The Work

March 30, 2011 5:35 PM

On Heels of Big First Quarter, Experts See M&A Boom Continuing

Posted by Tom Huddleston Jr.

The M&A market kicked off the year with a bang, and experts predict that the growth experienced during 2011's robust first quarter will continue throughout the year.

Preliminary data from Thomson Reuters shows a 58 percent rise in deal volume in the first quarter, according to The New York Times, with the biggest deal during the three-month period announced just last week: AT&T's $39 billion acquisition of T-Mobile.

Meanwhile--according to a public relations firm's survey of 40 leading M&A bankers and attorneys released Tuesday--the dealmaking community sees the transactional hot streak continuing throughout 2011.

The Brunswick Group's fourth annual M&A Survey found 92 percent of respondents saying that they believe deal activity will continue to increase over the next three quarters. Only 78 percent of last year's respondents were similarly optimistic. 

What's behind the sunny outlook?  Survey respondents cited confidence in the market among company CEOs and boards, as well as an improving economy. [Download the survey here.]

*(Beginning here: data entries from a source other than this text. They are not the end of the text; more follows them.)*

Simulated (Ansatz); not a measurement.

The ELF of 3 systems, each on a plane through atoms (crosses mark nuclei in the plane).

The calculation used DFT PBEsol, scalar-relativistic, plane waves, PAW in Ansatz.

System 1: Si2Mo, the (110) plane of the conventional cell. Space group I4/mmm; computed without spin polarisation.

Evidence of that confidence can be found in the fact that more was spent on corporate takeovers during the first quarter of 2011 than during any three-month period since the second quarter of 2008, just before the collapse of Lehman Brothers Holdings Inc., according to Bloomberg. Data compiled by Bloomberg shows that the median amount spent by acquirers on takeovers in the first quarter was more than nine times earnings prior to interest, taxes, depreciation, and amortization (EBITDA).

While impressive, the figure still pales to the spread achieved during the last M&A peak, during 2008, when acquiring companies paid 11.4 times EBITDA for takeover targets.  

Andrew Bednar, a founding partner at investment bank Perella Weinberg Partners LP in New York, told Bloomberg that the current spending spree is being driven, in part, by shareholders encouraging company executives to put stores of cash on hand to use.

"Equity markets will not reward corporate executives for managing cash," Bednar told Bloomberg. "They will be measured by how well they strategically invest cash."

The Brunswick Group's survey also shows that dealmakers expect a majority of 2011 deals (59 percent) to come from domestic transactions made by strategic buyers, with health care identified as the industry ripest for consolidation. 

Just over half of survey respondents named Asia-cased companies as those most likely to make inbound acquisitions in the U.S., followed by Europe and the Middle East. As for the latter region, The Wall Street Journal took a look at the stalled Middle Eastern market, pointing specifically to a recent move by United Arab Emirates telecommunications company Etisalat, which halted plans to acquire a $12 billion stake in Kuwaiti competitor Zain.

The WSJ reports that the decision by Etisalat, made due to a combination of divisions among Zain shareholders and uncertainty in the region, exemplifies the difficulty that dealmakers working in the region are likely to face for the foreseeable future.